Pillar Nodes (CapturedNodes)

Guaranteed SLA matching through hard constraints by architecture

One of the most challenging tasks in route and schedule optimization is to avoid SLA violations. In JOpt.TourOptimizer, an SLA of a Node is called an OpeningHour with a particular TimeWindow. Usually, optimizers try to position Nodes most optimally, sometimes even violating SLAs depending on the cost-benefit ratio. But how do you tell an optimizer that being 10 minutes late at one Node is fine, but for another Node, it is not acceptable?

Most optimizers address this by assigning extremely high cost penalties. In JOpt, we take a fundamentally different approach: a hard constraint is an architectural property, not a cost property. The optimizer's architecture is designed so that hard constraints cannot be violated. The search space is structurally cut to exclude invalid solutions.

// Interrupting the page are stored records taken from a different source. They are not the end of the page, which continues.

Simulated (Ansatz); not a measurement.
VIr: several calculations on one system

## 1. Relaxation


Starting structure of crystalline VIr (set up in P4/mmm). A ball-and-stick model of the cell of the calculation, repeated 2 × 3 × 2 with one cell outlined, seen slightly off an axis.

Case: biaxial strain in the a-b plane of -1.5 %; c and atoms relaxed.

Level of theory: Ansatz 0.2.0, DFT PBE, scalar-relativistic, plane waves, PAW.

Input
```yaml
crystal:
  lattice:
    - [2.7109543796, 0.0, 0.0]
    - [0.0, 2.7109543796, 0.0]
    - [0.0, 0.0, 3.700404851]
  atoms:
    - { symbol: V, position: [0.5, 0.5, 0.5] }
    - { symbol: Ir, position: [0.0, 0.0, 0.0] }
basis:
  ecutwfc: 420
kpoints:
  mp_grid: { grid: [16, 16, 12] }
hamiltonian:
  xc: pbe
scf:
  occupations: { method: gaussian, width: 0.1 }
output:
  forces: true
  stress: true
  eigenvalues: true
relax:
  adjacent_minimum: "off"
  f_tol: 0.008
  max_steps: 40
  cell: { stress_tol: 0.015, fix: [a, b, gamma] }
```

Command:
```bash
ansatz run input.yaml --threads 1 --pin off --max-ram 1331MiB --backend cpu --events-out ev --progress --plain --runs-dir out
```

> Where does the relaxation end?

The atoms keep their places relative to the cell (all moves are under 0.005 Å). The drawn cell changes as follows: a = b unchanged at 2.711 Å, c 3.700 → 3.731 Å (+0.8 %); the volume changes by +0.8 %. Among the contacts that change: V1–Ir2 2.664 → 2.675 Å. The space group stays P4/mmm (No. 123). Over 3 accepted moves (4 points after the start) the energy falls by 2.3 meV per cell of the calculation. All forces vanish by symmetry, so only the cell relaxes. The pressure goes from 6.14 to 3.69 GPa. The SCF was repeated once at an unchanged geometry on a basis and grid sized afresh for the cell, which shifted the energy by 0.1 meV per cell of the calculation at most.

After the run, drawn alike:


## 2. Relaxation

A CapturedNode (also called a Pillar or PillarNode) is the primary mechanism for this. Its OpeningHours cannot be violated under any circumstances. Other nodes in the schedule flow around the Pillar. They shift, reorder, or move to different resources to keep the Pillar's time window intact.

Overview

• Why not penalties?
• How Pillars work
• Conflict resolution
• Illustrated conflict cases
• Node types and mandatory resource
• Usage example
• Modeling guidance
• Closing words

Why not penalties?

Penalty-based "hard" constraints are pseudo constraints. They are expensive soft constraints pretending to be hard. In practice, three things go wrong as problem complexity grows:

1. The optimizer wastes its budget. The search algorithm spends most of its capacity satisfying inflated penalty terms instead of optimizing the actual schedule. Soft constraints like travel time, overtime, and fairness are starved.
2. Pseudo-hard constraints fight each other. With dozens of penalty-based "hard" constraints competing in the same cost function, the optimizer trades violations between them. A solution that violates one SLA to save another is "optimal" by the numbers but unacceptable for the business.
3. There is no guarantee. A sufficiently complex problem will find ways to violate even very high penalties. A cost function cannot reliably distinguish "preferred" from "legally required."

This limitation was not theoretical. It was reported by customers running large-scale field-service operations with thousands of daily dispatches and contractual SLAs. As their problem complexity grew, penalty-based solvers produced increasingly problematic results. The motivation for Pillar Nodes came directly from these real-world scenarios.

How Pillars work

A Pillar acts as a fixed anchor in the route timeline. Its OpeningHours are treated as absolute feasibility boundaries:

• The visit must be placed within the time window.
• The Pillar can optionally move within its window, or be fully constrained to a specific slot.
• In all cases, the window boundaries are inviolable.
• Arriving outside the Pillar's time window is structurally impossible. The optimizer will not generate such a solution.

This is a direct consequence of JOpt's attempt-based architecture. Every possible permutation of nodes and resources will lead to a valid solution. The optimizer effectively cuts the solution space for invalid solutions. In return, every solution it can find is valid: not necessarily converging or at optimal costs, but not containing any hard constraint violations.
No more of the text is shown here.